Here’s a quick catch-up on Moorhead’s resume His high-flying, adaptable offenses brought him from FCS to the SEC in three years.

NCAA Football: SEC Football Media Day Dale Zanine-USA TODAY Sports

When Dan Mullen moved from Mississippi State to Florida last winter, the Bulldogs were at a crossroads. Mullen built something impressive in Starkville, but the program there still has a history of not being competitive. The school had no choice but to replace Mullen with a great hire who could build on his foundation. Time will tell if MSU succeeded, but in hiring Penn State offensive coordinator Joe Moorhead, they’ve given themselves a good shot.

Moorhead, 44, has risen rapidly through the coaching ranks.

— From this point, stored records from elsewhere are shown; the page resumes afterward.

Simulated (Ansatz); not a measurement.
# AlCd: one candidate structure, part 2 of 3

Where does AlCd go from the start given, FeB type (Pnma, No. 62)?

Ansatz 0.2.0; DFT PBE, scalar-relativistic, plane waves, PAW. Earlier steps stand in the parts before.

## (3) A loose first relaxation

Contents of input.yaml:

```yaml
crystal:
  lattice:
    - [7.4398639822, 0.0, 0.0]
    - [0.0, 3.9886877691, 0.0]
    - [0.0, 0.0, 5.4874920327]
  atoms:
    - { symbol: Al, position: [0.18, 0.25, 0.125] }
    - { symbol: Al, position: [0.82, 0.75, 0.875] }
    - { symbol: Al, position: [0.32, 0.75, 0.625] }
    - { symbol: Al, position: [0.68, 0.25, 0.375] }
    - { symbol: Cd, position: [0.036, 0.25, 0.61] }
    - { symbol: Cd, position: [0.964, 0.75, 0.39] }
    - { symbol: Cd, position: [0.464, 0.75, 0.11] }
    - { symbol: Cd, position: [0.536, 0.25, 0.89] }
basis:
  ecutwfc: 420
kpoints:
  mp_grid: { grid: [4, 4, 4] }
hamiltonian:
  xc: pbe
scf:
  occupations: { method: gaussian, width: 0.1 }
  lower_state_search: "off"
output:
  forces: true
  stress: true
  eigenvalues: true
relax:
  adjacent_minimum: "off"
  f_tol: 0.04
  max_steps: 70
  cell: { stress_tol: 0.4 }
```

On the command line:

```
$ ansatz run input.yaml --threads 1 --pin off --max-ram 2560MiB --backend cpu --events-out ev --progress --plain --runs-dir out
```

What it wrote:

If you just read the lines on Moorhead’s bio, you get the idea:

  • 1998-99: Pitt grad assistant
  • 2000: Georgetown RBs coach
  • 2001-02: Georgetown QBs coach
  • 2003: Georgetown offensive coordinator
  • 2004: Akron receivers coach
  • 2005: Akron receivers coach/assistant head coach/passing game coordinator
  • 2006-08: Akron offensive coordinator
  • 2009-10: UConn offensive coordinator
  • 2011: UConn QBs coach
  • 2012-15: Fordham head coach
  • 2016-17: Penn State offensive coordinator

He’s been a QB coach at his last few stops, too. And now he’s a head coach in the SEC, three years after wrapping up his first head coaching job — in FCS.

Moorhead’s career accelerated because of his elite offenses.

In 2013, his Fordham offense was 12th in FCS in yards per game, tops in the Patriot League. The next year, the Rams moved up to seventh nationally, and then to sixth. That success prompted James Franklin to hire Moorhead in State College.

Those offenses have ticked because of their talent, but also because Moorhead’s put that talent in positions to succeed.

At Penn State, he inherited Saquon Barkley. Yeah, that helped.

But lots of teams have high-end individual talent on offense, even if they don’t have Barkley. Moorhead helped turn Trace McSorley into one of the best QBs in the country overnight, and he drew up some plays in huge moments (like this) that turned out brilliant.

Moorhead explained his offensive philosophy in great detail in an interview with SB Nation’s Bill Connelly. These are the key points of emphasis in a Moorhead offense:

  • Use the same personnel as much as possible, to keep defenses guessing.
  • Teach the QB a lot, and empower him to make decisions.
  • Put an option read onto every play, giving the QB choices if things look bad.
  • Don’t get locked into one offensive system, which defenses can dictate to.
  • Adapt to players’ strengths, rather than forcing them to fit a particular mold.

This, from Moorhead, is maybe the best summation of what MSU will look like:

“What excites me the most is the simplicity and flexibility of our system,” he says. “We can tailor it to a running quarterback, and we can tailor it to a throwing quarterback. If we need to pass more because that’s our strength, then we’ve done that — 5,000 yards one year at Fordham, and Trace has broken all the records at Penn State. If it’s a team that’s more offensive line-centered and run game-centered, then we can lean on that. We’ve never been higher than 55 percent [run or pass], one way or the other.”

Mississippi fans, as you’d expect, are excited about the potential here.

From MSU blog For Whom the Cowbell Tolls:

Moorhead clearly means business here at Mississippi State. Never in my life have I been so excited for a coach. Mark my words. He will be the greatest coach in program history. Go on and get him a place ready in the record books and in the ring of honor. If his word is indication of what we will be seeing in the future, we are in for some of the most fun days in history. The best is yet to come, because JoMo is bringing it. September 1st when we play Stephen F. Austin to kick off the 2018 year will be the start of the glory days of Mississippi State Football. I and hopefully everyone else will be begging for Moor. Moor Cowbell that is.